Tuesday, May 2, 2017

sweet intensity with leonard cohen...

For the past week I  have found myself going deeper into a long standing yet rarely considered interest in the music and motivation of Leonard Cohen. When I began playing the guitar I was smitten by "Suzanne," "Sisters of Mercy," "Bird on a Wire" and "Song of Isaac." There was such sweet intensity in every verse that listening became intentional. Sacramental. I soon found that I could only endure small portions. Like watching a Bergman film or savoring the exquisite flavors of the banquet table, my whole self was required for this music with no casual encounters allowed!

With minor exceptions, I favored Cohen's own renderings of his music more nuanced and passionate than the prettier cover versions.  Yes, we all give thanks to Judy Collins for her take on "Suzanne" - that guitar foundation is still enchanting - and her live take on "Joan of Arc" is arguably the most achingly beautiful recording of this song in the whole of creation. It fully captures the paradox of "beautiful losers" who learn of life and love by failure. The 
universe is unanimous, too in decreeing Jeff Buckley the owner of "Hallelujah" while Madeline Peyroux brings glory to "Dance Me to the End of Love." Nevertheless, whether it is the early semi-acoustic songs or the later full blown gypsy jazz, world music travelling circus approach: Leonard's own voice takes his songs to places no one else can even imagine. Others may make the artist's music more marketable than the original, but no one can reveal the truth of these songs better than the master himself.

Notice how Cohen uses women's voices here rather than inanimate musical instruments  like violins or organ to fill out the sounds of this performance: the combination of simple guitar playing minor chords against his own stark voice while surrounding the lyrics with the
angelic warmth of Sonia Washburn and Jennifer Warren voices creates an ecstatic tension aching to be released. In an updated manner, Cohen does much the same thing - adding synthesizers and a larger band to the equation - but still juxtaposing the heavenly harmonies of his female singers with his own earthy gravitas. What a smorgasboard of paradox!
 
One of the things I cherish most about Cohen's music is its spirituality:  it is fully embodied with heaven embracing earth, spirit dancing with flesh, and suffering as fully realized as joy and justice.  He may claim to be sentimental - affirming only a half truth - but there is nothing sentimental to his lyrics or sound. Like an Old Testament prophet at prayer, Cohen honors both the going out in sorrow and the return in joy where the trees sing and the mountains shout and shadows are no less real than light.  Like he proclaims:  this is soul music like unto "the staggering account of the Sermon on the Mount that I don't pretend to understand at all..."
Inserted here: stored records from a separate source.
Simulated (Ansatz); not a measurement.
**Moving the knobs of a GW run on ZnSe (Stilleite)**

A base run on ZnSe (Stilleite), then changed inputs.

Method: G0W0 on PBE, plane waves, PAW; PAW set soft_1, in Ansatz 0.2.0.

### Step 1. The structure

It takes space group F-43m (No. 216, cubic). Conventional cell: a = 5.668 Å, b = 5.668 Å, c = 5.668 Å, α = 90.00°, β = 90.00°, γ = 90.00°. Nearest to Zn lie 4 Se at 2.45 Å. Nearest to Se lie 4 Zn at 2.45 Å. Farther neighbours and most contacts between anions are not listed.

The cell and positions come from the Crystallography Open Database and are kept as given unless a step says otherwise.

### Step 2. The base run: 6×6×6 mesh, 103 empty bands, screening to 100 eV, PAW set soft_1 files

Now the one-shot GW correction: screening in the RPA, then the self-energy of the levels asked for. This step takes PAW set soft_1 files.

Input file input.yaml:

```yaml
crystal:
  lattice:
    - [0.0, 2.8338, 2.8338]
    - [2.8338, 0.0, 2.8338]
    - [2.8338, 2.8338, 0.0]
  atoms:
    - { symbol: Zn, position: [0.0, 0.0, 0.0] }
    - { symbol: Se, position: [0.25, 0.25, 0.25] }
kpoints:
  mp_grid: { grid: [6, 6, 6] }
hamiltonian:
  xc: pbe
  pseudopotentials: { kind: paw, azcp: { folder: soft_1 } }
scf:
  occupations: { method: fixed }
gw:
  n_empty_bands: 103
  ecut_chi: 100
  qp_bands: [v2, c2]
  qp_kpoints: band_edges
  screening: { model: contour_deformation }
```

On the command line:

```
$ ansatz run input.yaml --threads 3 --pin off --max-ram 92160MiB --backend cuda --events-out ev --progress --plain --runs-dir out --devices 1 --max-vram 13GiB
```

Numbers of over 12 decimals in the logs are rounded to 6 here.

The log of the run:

Fr. Richard Rohr speaks of paradoxical spirituality as a maturing faith. Sadly, it is not one the Church often honors nor one that adolescent fundamentalists of any hue easily accept. In a reflection on the wisdom of the Cross, Rohr confesses:

I believe—if I am to believe Jesus—that God is precisely suffering love. If Jesus is the living “image of the invisible God” (Colossians 1:15), and if there is this much suffering in the world, then God is in some very real way suffering. God is not watching it, but in it! Did your church ever tell you that? How else can we understand the revelation of the cross and that our central Christian image is a naked, bleeding, suffering man? Christians strangely worship a suffering God, largely without realizing it; and Christian mystics even say that there is only one cosmic suffering, and we all share in it, as Paul also seems to intuit (Colossians 1:24).

Many of the happiest and most peaceful people I know love this “crucified God” who walks with crucified people, and thus reveals and “redeems” their plight as God’s own. For them, Jesus is not observing human suffering from a distance; he is somehow in human suffering with us and for us. He includes our suffering in the co-redemption of the world, as “all creation groans in one great act of giving birth”  (Romans 8:22). We “make up in our own bodies all that still has to be undergone for the sake of the Whole Body” (Colossians 1:24). The genius of Jesus’ ministry is his revelation that God uses tragedy, suffering, pain, betrayal, and death itself, not to wound you but in fact to bring you to God. There are no dead ends. Everything can be transmuted and everything can be used.


Clearly this is why Cohen's music speaks more deeply to me at this moment in life:  there are NO dead ends - everything from agony to laughter - is being used to move us into the embrace of grace.